Greece’s bank rescue and aid program have little room for delay as creditors move toward the first review of the country’s compliance with its bailout terms, European Commission Vice President Valdis Dombrovskis said.
The review of Greece’s four biggest banks is linked to the country’s 86 billion-euro ($97 billion) aid program to boost confidence that Prime Minister Alexis Tsipras will follow through on economic reforms, Dombrovskis said in an interview Monday in Brussels. As a result, he said, it’s premature to discuss separating the banking milestones from the rescue goals.

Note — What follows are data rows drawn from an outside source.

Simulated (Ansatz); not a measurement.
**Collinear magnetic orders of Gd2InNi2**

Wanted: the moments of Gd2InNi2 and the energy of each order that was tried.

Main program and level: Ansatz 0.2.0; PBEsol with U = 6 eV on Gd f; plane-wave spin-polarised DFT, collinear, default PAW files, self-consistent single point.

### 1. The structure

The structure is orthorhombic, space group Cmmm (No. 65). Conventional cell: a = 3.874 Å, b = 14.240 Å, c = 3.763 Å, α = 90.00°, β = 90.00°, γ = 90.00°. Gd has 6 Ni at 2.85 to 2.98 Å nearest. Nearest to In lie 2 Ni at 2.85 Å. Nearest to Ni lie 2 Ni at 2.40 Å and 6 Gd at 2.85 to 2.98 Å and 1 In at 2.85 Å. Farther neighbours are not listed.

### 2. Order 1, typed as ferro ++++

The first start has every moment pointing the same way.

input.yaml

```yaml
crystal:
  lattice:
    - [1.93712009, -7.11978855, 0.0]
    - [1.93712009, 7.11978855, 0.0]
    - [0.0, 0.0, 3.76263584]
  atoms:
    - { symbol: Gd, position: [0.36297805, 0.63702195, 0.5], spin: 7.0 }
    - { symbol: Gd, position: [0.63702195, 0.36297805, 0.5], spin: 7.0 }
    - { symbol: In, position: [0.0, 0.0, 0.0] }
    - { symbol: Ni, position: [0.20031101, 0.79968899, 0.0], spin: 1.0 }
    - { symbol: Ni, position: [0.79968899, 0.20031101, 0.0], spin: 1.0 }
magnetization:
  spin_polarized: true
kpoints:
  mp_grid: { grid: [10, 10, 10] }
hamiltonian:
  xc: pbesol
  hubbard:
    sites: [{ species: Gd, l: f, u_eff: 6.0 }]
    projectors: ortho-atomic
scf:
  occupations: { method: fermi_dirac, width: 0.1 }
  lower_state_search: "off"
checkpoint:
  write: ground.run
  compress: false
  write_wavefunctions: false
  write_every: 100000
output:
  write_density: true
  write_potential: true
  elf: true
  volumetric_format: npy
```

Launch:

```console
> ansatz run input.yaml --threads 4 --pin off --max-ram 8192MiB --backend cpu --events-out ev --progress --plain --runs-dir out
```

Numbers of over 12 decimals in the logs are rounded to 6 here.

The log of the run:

“We can always look at technical solutions, but it’s important to have progress as regards the whole program,” said Dombrovskis, whose portfolio includes the 19-nation euro area. Greece needs to rebuild trust with its euro-area partners “and in many countries this first review is seen as an important indicator,” he said.
Greece faces a tight timeline under the terms of its third bailout, hashed out in August after months of contentious talks in Brussels. Tsipras needs to cut spending, enact pension and tax changes and agree with creditor nations and the International Monetary Fund on a long-term debt strategy.
The aid package allocates as much as 25 billion euros for National Bank of Greece SA, Piraeus Bank SA, Eurobank Ergasias SA and Alpha Bank AE. For full access to the bank aid, euro-area finance ministers need to approve the release of 15 billion euros by Nov. 15, so it can join 10 billion euros sitting in a segregated account at the European Stability Mechanism firewall fund.
The European Central Bank is conducting an asset quality review and stress test to determine what the banks need. The National Bank of Greece said Tuesday in an Athens bourse filing that “it is examining, as deemed appropriate, a range of alternative proposals to meet potential recapitalization needs,” in view of the asset quality review results and ECB stress tests.
Greek bank shares extended losses on Tuesday after falling more than 15 percent on Monday, amid speculation that the capital shortfall to be identified in ECB’s review and stress test will wipe out much of their existing equity. Banks have lost over 70 percent of their market value since Greek Prime Minister Alexis Tsipras imposed capital controls, in June.
The money for the banks is tied to the overall program review that’s expected to take place in October and November, though no exact date has been set.
One solution might be to accelerate the schedule for the financial part of that first program review, a euro-area official said earlier this month. Greece’s creditors have made it clear that they won’t release bailout funds unless Tsipras’s government meets the conditions spelled out in the bailout deal.
“Currently, I would say that things are more or less on track, so it’s important that Greek authorities stick with their commitments,” said Dombrovskis, who plans to hold talks in Greece on the rescue effort in the second half of October. “Intensive work” is under way to work with the Greek government and help it meet its milestones, he said.